In re Novell, Inc. Shareholder Litigation: Allegations that Board Treated Bidders in Materially Different Manner Stated Claim that Board Acted in Bad Faith
March 11, 2013
Publication| Corporate Transactions| Corporate & Chancery Litigation
In In re Novell, Inc. Shareholder Litigation, 2013 WL 322560 (Del. Ch. Jan. 3, 2013), Vice Chancellor Noble of the Court of Chancery declined to dismiss breach of fiduciary duty claims against the board of directors (the “Board”) of Novell, Inc. (“Novell” or the “Company”), concluding that the plaintiffs’ allegations that the Board had treated a serious bidder in a materially different manner than Novell’s eventual acquiror supported a reasonable inference that the Board had acted in bad faith.
In early 2010, Novell received an unsolicited proposal from Elliott Associates LP (“Elliott”) to acquire the Company for $5.75 per share in cash. Although the Board rejected Elliott’s bid as inadequate, Novell publicly announced on March 20, 2010 that the Board would engage in a process to explore various alternatives to enhance stockholder value. From March 2010 to August 2010, the Board, with the assistance of J.P. Morgan, its financial advisor, contacted over 50 potential acquirors, 30 of which entered into non-disclosure agreements with Novell. Throughout the process, Novell received offers from parties interested in purchasing portions of Novell’s business, Novell’s patent portfolio and Novell as a whole.
Attachmate Corporation (“Attachmate”) and an unidentified private equity firm (“Party C”) emerged as the most serious potential acquirors of Novell. By August 27, 2010, Attachmate and Party C had submitted their “best and final” offers for Novell at the request of the Board. Although Attachmate’s bid ($4.80 per share) was lower than Party C’s bid ($4.86 per share), the Board granted Attachmate a period of exclusivity until September 27, 2010, which was later extended to October 25, 2010, to negotiate a transaction. Near the end of the extended exclusivity period, Novell received an offer from Microsoft Corporation (“Microsoft”) to license or purchase a portion of Novell’s patent portfolio for $450 million. Shortly thereafter, Attachmate increased its offer to $5.25 per share in cash, and on the same day, Party C submitted an unsolicited offer to acquire Novell for $5.75 per share.
The Board then approached Attachmate to gauge Attachmate’s interest in engaging in a transaction whereby Attachmate would acquire Novell as a whole after Novell’s patents were sold to Microsoft. On November 2, 2010, Attachmate raised its offer to $6.10 per share in cash, conditioned upon Novell receiving at least $450 million from the patent sale. On November 21, 2010, Novell entered into a merger agreement with Attachmate and a patent purchase agreement with Microsoft on those proposed terms. In order to facilitate Attachmate’s acquisition of Novell, Elliott, who had been approached by J.P. Morgan about potentially providing financing for Attachmate in the transaction, entered into a separate agreement with Attachmate to contribute a portion of its Novell shares to an affiliate of Attachmate in exchange for a post-merger equity interest in the affiliate. On April 27, 2011, the merger and the patent sale were completed.

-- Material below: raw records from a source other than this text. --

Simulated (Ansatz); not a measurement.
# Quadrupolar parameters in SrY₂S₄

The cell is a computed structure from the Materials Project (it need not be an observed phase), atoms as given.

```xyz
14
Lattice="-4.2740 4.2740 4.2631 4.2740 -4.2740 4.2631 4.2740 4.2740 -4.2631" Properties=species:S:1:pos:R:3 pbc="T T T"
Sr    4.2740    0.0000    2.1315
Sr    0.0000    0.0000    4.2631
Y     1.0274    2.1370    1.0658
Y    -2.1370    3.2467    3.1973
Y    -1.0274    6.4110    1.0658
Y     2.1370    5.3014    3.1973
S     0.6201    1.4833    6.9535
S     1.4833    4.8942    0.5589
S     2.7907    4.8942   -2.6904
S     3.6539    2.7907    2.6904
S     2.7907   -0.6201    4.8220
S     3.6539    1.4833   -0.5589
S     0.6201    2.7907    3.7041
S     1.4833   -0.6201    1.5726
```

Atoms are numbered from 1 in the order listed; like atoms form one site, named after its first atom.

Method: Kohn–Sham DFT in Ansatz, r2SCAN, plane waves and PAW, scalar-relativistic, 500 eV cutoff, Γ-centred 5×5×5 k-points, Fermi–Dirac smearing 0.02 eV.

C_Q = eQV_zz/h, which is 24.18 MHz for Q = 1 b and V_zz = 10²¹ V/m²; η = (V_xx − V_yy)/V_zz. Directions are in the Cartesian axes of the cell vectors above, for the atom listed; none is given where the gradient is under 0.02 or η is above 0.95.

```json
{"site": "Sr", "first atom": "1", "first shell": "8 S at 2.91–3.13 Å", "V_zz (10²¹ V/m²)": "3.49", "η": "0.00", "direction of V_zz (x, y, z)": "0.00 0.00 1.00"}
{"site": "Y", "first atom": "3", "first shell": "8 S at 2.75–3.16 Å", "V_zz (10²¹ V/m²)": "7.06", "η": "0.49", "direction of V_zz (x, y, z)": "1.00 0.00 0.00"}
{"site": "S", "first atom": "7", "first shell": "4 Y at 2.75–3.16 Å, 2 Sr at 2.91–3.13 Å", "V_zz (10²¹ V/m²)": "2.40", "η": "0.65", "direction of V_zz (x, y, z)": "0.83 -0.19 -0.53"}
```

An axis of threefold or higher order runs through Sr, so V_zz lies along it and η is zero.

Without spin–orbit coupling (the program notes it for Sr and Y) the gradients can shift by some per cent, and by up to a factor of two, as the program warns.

Plaintiffs sought post-closing money damages for breaches of fiduciary duty by the Board, alleging, among other things, that Novell’s “improper and opaque” sale process failed to maximize stockholder value with respect to Attachmate’s acquisition of Novell and the patent sale to Microsoft. These process-based claims centered around allegations that the Novell directors breached their fiduciary duties by improperly favoring Attachmate over Party C and other potential bidders throughout the sale process.
Specifically, plaintiffs alleged that the Board allowed Attachmate to partner with two of the Company’s principal stockholders when submitting its preliminary proposal and authorized J.P. Morgan to seek potential financing sources for Attachmate, while not providing these benefits to Party C and other potential acquirors. Additionally, plaintiffs alleged that the Board unreasonably decided to pursue the Attachmate bid without seeking an increased bid from Party C before granting exclusivity to Attachmate, despite the fact that Party C had submitted a higher bid than Attachmate at two stages in the process. Finally, plaintiffs claimed that the Board withheld information from Party C that was shared with Attachmate, including information about the potential sales of Novell’s other businesses and its patent portfolio, that may have incentivized Party C to increase its bid. As a result of these actions, plaintiffs alleged that the Board guided the outcome of the sales process toward a transaction with Attachmate and deprived stockholders of the opportunity to obtain a higher price for their shares.
In addressing the process claims, the Court of Chancery noted that where, as here, a corporation has a Section 102(b)(7) exculpation provision in its certificate of incorporation and the sale process has been run by concededly independent and disinterested directors, the complaint must adequately allege that the board of directors’ conduct amounts to bad faith to survive a motion to dismiss. The Court stated that one way for plaintiffs to meet this standard would be to show that the Board’s conduct was “so far beyond the bounds of reasonable judgment that it seems essentially inexplicable on any ground other than bad faith.” 2013 WL 322560, at *10.
The Court of Chancery concluded that the Board’s alleged conduct created a reasonable inference that the Novell directors and their financial advisor “treated Party C in a way that was both adverse and materially different from the way they treated Attachmate.” Id. at *9. Specifically, the Court questioned the Board’s decision not to tell Party C about the proceeds of the patent sale, while keeping Attachmate fully informed of the various strategic options Novell was considering throughout the process. While acknowledging that potential bidders need not be treated equally in all circumstances and that there may have been a plausible explanation for the Board’s conduct, the Court stated that, at the motion to dismiss stage, the Court did not have access to any factual justifications for the Board’s differential treatment of Attachmate and Party C. Accordingly, because it was reasonably conceivable that plaintiffs may be able to demonstrate that the Board’s conduct was in bad faith, exculpation under Section 102(b)(7) might be unavailable, and the Court concluded that the fiduciary duty claims against the Board must survive the motion to dismiss.
Following entry of the Court’s order with respect to plaintiff’s fiduciary duty claims, the Novell defendants moved for certification of an interlocutory appeal with respect to the bad faith claim. While the Court acknowledged that application of the reasonable conceivability standard in the context of a bad faith claim can be “challenging,” the Court refused to certify the appeal because the Novell defendants failed to demonstrate that the Court’s ruling established a legal right within the meaning of Delaware Supreme Court Rule 42(b). The Supreme Court subsequently refused to hear the interlocutory appeal.